We ourselves live in a different age. Not long ago in historical terms there was the industrial revolution, another supposedly great step forward, which involved misery on a massive scale for ordinary people. It is interesting to ponder if this was not also a trap of the kind that Harari points out. Once again numbers increased, this time massively, so we are now dependent upon our machines. This number of humans cannot survive without them. However, these increased numbers seriously threaten the survival of every other species on the planet and the effluent of all this industry is destroying the climate and environment. Are the Buddhas crying to us “Turn back, turn back before it is too late?” Perhaps it is too late already.

ON THE TREADMILL

This idea of seeming progress being a honey trap also applies at the individual level. Our modern society lures the young person into the trap of debt through advertising that proffers visions of happiness through possession, status and popularity which are to be realised by following the fashion. Thus they become wage slaves, tied down to a family life that turns out to be much more of a struggle than they ever imagined. Even supposedly spiritual activities become monetarised commodities and status symbols. The spirit is corrupted. As Thoreau is supposed to have said, most people live lives of quiet desperation. There must be many times in our lives when we have taken steps that enmesh us in things that we later come to regard as fetters. Perhaps, somewhere along the line, we did hear a “still small voice” whispering “Turn back, turn back,” but we did not listen.

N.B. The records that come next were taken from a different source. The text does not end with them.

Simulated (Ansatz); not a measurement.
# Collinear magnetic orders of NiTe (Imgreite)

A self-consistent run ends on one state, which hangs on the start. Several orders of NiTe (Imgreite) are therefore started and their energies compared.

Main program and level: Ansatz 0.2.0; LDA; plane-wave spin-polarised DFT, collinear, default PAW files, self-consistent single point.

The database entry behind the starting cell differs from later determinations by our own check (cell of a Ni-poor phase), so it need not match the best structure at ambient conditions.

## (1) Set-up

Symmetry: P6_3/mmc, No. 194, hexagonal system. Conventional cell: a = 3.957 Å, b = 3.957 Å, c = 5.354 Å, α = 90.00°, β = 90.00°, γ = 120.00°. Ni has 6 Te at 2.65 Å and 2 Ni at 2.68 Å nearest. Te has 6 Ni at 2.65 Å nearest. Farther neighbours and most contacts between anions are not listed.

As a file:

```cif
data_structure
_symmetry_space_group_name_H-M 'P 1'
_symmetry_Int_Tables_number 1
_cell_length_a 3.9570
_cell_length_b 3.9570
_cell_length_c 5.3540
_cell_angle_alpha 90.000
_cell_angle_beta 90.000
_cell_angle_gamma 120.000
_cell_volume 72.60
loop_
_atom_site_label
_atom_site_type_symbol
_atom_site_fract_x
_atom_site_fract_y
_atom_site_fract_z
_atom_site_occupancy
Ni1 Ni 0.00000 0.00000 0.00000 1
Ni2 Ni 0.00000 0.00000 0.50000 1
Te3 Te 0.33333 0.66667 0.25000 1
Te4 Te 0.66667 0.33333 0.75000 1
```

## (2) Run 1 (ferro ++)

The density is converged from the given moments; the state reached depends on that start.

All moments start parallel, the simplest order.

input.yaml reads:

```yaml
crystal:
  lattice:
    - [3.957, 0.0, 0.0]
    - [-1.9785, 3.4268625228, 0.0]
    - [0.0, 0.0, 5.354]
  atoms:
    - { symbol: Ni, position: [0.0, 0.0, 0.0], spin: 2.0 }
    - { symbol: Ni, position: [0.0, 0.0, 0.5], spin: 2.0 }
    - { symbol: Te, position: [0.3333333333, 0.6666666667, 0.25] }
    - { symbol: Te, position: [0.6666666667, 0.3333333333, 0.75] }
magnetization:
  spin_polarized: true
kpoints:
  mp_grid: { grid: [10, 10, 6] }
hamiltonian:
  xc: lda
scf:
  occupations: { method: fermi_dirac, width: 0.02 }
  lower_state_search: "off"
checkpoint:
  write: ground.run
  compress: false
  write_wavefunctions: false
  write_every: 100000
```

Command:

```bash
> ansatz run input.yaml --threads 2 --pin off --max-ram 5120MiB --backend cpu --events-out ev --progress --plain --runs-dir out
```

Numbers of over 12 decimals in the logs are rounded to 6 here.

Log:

So at both the individual and the collective level Buddhism is an advocacy of caution, suggesting that we not rush madly ahead into seemingly attractive projects that actually entrap us. There is much said these days about Buddhism being about living in the present moment, but when one considers the Buddhist philosophy it actually says a lot more about taking a longer term view. The Buddhas see us rising and falling according to our deeds. Nothing is predetermined. We make our own way, but we can heed the influence of the sage or we can ignore it. Ignorance (avidya) is the root of all evil, say the Buddhas.

STAY FREE

There is a common criticism of Buddhism as negative. Many Buddhist injunctions are in negative form - desist from this, move away from that, don’t do such-and-such, practise non-greed, non-hate, non-delusion and so on. Some modern sanghas have gone so far as to try to rewrite all this in positive language and there is some benefit in doing so. However, something is also lost thereby. Buddhism tells us what to avoid if we are to stay free. In saying to turn back, the Buddhas are suggesting that our basic instincts are sound and that we ignore them at our peril. Turn back from greed, turn back from hate, turn back from delusion - deep down, one already knows this is right, but, in the heat of the moment, we often go astray.